Comments and Discussion

4 Responses

  1. I believe that the contrast between our true identity in Christ and our self made image that is projected to the world boils down to this: Who are we most trying to please, God or man?

  2. Our self-created “Me Hall of Fame” (often called a resume) can distract us and others from our shame, but it can’t unleash God’s power of forgiveness and restoration that will completely remove it. The shame-denying veil we wear motivates the disparity between who we are and who we pretend to be. That’s because we like Adam and Eve try to hide parts of us from God, other people, and even from self. Meanwhile God asks: “(Your name here) where are you?” He hasn’t lost sight of you and the unpleasant realities you are trying to hide, but you have. God’s asking you to walk in the light — to openly, honestly, and verbally acknowledge where you really are — to freely expose the shame of your rebellious and hurting heart so that He can heal and transform it from glory to glory.

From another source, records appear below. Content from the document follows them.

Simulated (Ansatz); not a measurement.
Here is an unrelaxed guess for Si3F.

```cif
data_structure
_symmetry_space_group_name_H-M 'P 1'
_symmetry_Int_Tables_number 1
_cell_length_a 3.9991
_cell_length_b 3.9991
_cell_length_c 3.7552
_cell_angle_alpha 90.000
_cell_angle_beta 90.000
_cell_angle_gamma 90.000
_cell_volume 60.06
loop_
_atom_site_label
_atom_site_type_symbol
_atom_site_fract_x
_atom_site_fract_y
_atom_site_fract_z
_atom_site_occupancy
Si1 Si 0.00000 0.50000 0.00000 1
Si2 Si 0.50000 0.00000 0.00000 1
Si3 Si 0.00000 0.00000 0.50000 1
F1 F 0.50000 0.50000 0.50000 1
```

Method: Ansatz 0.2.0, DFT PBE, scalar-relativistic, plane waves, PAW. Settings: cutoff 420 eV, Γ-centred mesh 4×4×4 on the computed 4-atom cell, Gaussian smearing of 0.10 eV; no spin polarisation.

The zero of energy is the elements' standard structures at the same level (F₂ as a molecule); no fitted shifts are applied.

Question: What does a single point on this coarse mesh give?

  3. I have worn many masks in my day. Different ones for different scenarios. All to satisfy little ‘ol me. As I searched for love, acceptance, worth, identity, and security, I was a one-man, mask-wearing band. Now all I want is for others to see Jesus in me.
    I’ve discovered He fits better when all other masks are first removed.

    Ephesians 4:24
    And to put on the new self, created after the likeness of God in true righteousness and holiness.

  4. Today’s text has really got me thinking about what masks or veils I have worn and are wearing for the sake of some perfect religious image I think I need to personify.
    I hope the series From Glory to Glory will be put in buck form.